A recently formed group called "The Alliance for Toll-Free Interstates (ATFI) announced itself this week, opposing tolls on existing federal interstates.
Comprised of associations representing restaurants, trucking companies, truckstops and travel plazas as well as the moving & storage industry, vehicle rental industry, motorists, and motorcyclists, and individual citizens, the ATFI is a broad-based organization united by the belief that a viable, sustainable solution to America's transportation funding needs must not include putting new tolls on existing interstates.
ATFI is focused on educating the public and policymakers about the negative impact that tolling existing interstates will have on citizens, businesses, and the U.S. economy.

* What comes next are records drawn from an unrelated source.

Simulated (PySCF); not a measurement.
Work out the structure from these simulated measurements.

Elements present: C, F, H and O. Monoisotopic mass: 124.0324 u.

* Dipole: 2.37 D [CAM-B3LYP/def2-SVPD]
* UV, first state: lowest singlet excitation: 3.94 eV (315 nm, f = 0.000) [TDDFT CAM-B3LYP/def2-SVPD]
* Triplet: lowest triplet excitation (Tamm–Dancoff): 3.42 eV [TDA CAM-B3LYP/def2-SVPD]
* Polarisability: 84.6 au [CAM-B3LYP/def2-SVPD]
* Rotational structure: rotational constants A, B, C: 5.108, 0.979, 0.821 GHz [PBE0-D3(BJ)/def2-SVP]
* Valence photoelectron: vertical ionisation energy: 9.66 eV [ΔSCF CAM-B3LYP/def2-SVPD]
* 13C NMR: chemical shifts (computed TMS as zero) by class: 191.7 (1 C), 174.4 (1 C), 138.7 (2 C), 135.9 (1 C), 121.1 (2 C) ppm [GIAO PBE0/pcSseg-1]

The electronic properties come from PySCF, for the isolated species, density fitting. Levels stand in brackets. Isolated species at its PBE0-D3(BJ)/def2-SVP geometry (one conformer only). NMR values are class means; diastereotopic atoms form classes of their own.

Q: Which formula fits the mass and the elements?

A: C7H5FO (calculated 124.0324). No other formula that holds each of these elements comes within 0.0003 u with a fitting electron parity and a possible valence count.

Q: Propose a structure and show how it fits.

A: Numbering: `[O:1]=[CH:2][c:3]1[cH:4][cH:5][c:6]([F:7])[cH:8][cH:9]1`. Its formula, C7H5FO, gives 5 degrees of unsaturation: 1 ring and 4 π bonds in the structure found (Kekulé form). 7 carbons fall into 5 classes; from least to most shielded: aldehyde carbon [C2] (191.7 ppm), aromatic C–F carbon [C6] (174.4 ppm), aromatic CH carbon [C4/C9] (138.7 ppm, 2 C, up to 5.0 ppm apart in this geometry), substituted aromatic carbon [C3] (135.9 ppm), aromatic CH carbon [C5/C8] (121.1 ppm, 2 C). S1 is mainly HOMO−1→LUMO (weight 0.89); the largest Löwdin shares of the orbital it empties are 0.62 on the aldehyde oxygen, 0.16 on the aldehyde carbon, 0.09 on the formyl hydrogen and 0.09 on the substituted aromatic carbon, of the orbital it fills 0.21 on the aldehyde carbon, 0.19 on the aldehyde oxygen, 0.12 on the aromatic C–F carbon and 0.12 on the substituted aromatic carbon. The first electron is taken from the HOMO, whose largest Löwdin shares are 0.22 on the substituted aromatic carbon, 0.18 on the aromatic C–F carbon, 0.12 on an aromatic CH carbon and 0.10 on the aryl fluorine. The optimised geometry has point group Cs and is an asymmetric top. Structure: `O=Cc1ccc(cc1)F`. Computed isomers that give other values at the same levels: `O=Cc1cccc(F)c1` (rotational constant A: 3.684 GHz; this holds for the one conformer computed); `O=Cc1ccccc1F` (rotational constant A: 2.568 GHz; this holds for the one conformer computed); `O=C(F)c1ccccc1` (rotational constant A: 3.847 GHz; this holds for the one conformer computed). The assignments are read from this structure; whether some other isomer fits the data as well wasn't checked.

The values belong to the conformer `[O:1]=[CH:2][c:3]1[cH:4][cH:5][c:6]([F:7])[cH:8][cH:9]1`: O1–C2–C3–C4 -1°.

"Since its inception, The Federal Interstate Highway System has facilitated unrestricted commerce and travel throughout the country", says Jay Perron, ATFI member and Vice President of Government Affairs and Public Policy for the International Franchise Association. "It is vital to the U.S. supply chain and has revolutionized the way America does business. Tolling existing interstates would reverse this progress, raising costs for travelers, businesses, and consumers, and harming the many businesses and communities located along interstate routes subject to new tolls."
While federal law prohibits tolls on existing Interstate highway lanes, a federal pilot program allows three states to place tolls on existing lanes within their borders.
Since the program was created, numerous states have spent millions of dollars seeking Federal Highway Administration approval. But due to public opposition, among other reasons, not one state has implemented tolling under the program. ATFI is calling on Congress to repeal the pilot program.
With Congress debating long-term transportation funding and states looking for additional revenue, the tolling industry is pressuring lawmakers to open existing federal interstate capacity to tolls.
Numerous studies analyzing the impacts of tolling existing interstate lanes have found that tolls create significant traffic diversion onto secondary roads, carry an astronomically high cost to administer and hurt the local and regional economies surrounding the toll facilities.
President Obama's announcement yesterday brought the transportation funding debate to center-stage and demonstrated that there are many options being discussed.
Hayes Framme, spokesman for ATFI stated, "We know that Congress must find funding to meet our transportation infrastructure challenges. However, time and again, tolls have proven to be an unreliable, expensive, and inefficient means of generating revenue for roads."